An organisation called Bridges for Media Freedom has circulated the skeleton arguments that Julian Assange’s legal team are using in the extradition hearing that started today.
Part one of the document is here and part two is here.

The defence team, headed by Edward Fitzgerald QC, argue that the extradition proceedings amounts to an abuse of process in three separate but overlapping categories:
The request seeks extradition for what is a classic “political offence”. Extradition for a political offence is expressly prohibited by Article 4(1) of the Anglo-US Extradition Treaty. Therefore, it constitutes an abuse of this Court’s process to require this Court to extradite on the basis of the Anglo-US Treaty in breach of the Treaty’s express provisions.
The prosecution is being pursued for ulterior political motives and not in good faith. That engages the jurisdiction recognised in the successive cases of R (Bermingham and Others) v Director of the Serious Fraud Office [2007] QB 727 and R (Government of the USA) v Bow Street Magistrates' Court [2007] 1 WLR 1157 (“Tollman”).

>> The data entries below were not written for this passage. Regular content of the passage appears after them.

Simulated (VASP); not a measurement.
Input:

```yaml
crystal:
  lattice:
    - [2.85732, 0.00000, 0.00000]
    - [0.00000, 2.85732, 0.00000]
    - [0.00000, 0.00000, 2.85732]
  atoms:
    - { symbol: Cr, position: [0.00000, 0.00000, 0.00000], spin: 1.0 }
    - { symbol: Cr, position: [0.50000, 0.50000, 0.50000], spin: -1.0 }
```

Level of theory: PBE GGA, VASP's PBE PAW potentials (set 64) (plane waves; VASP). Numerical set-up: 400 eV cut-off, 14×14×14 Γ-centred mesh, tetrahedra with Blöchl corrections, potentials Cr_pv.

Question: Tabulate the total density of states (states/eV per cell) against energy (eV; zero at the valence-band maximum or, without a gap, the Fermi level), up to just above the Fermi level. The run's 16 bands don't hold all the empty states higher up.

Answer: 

The request fundamentally misrepresents the facts in order to bring this case within the bounds of an extradition crime; both by misrepresenting that Julian Assange materially assisted Chelsea Manning in accessing national security information; and then by misrepresenting that there was a reckless disclosure of the names of particular individuals [as alleged in counts 15, 16, 17]. That point engages the jurisdiction recognised in the successive cases of Castillo v Spain [2005] 1 WLR 1043, Spain v Murua [2010] EWHC 2609 (Admin), and Zakrzewski v Regional Court in Lodz, Poland [2013] 1 WLR 324.
They also argue that extradition should be refused on the following grounds:
Extradition is barred under s81(a) of the Extradition Act 2003 by reason of the political motivation of the request, which is directed at Mr Assange because of the political opinions he holds and that have guided his actions. Moreover we submit that extradition is barred under s81(b) because it exposes Mr Assange to the real risk of discrimination on grounds of “political opinions” and his foreign nationality at every stage of the criminal justice process in the US.
It would be unjust and oppressive to extradite Mr Assange by reason of the lapse of time since the alleged offences, and the effect that extradition would now have on his family and young children.
Extradition is barred under s87 of the Extradition Act because it would expose Mr Assange to a complete denial of his right to a fair trial under Article 6 of the human rights convention.
It would further expose him to a flagrant denial of his rights under Article 10 of the convention to freedom of expression, to receive and impart information and to protect his own journalistic sources. It would further expose him to a violation of Article 7 of the convention because it would involve a novel and unforeseeable extension of the law.
Extradition is barred because it would expose Mr Assange to inhuman and degrading treatment contrary to Article 3 of the human rights convention. That is because of the risk of a wholly disproportionate sentence, amounting in effect to a life sentence; and because of the virtual certainty that he will be exposed to inhuman and degrading treatment in prison in the United States because of the inevitable impact of those conditions on someone with his mental vulnerabilities.
Extradition should be refused under s91 of the Extradition Act because it would be unjust and oppressive to extradite Mr Assange by reason of his mental condition and the high risk of suicide if he is extradited.
The following submissions are particularly relevant to today’s hearing. (I have marked the most interesting in bold):
On 24 June 2020 the US issued a press release signalling that the indictment has been superseded, again. This third iteration of the indictment adds a series of additional factual allegations, unrelated to the Manning allegations, concerning allegations of general encouragement/solicitations to persons to steal (hack) inter alia US classified information. See primarily new §§4-6 and 35-92. The defence (not the prosecution) immediately brought this development to the attention of the Court.
On 2 July 2020, the US served the new indictment on the defence (but not the Court) and indicated that it was considering how to proceed.
On 12 August 2020, the US issued a fresh extradition request (dated 17 July 2020) founded upon the new indictment. The US proposes to invite this Court, on 7 September 2020, to order Mr Assange’s discharge in respect of the existing proceedings whereupon the US will re-arrest him on the fresh request.
Despite requests, the US have offered no explanation for the absence of these allegations from the first (or even second) indictment, where the allegations date from 2009 and could have been (and were being – see below) prosecuted at any time in the last decade, including prior to emergence of the Swedish proceedings. Neither has there even been explanation for why, in the context of these proceedings extant since April 2019, these materials arrive a year and half after their commencement, 6 months after opening submissions, and days prior to the (third listing) of the evidential hearing.
Updated with corrections at 1520 on 7 September.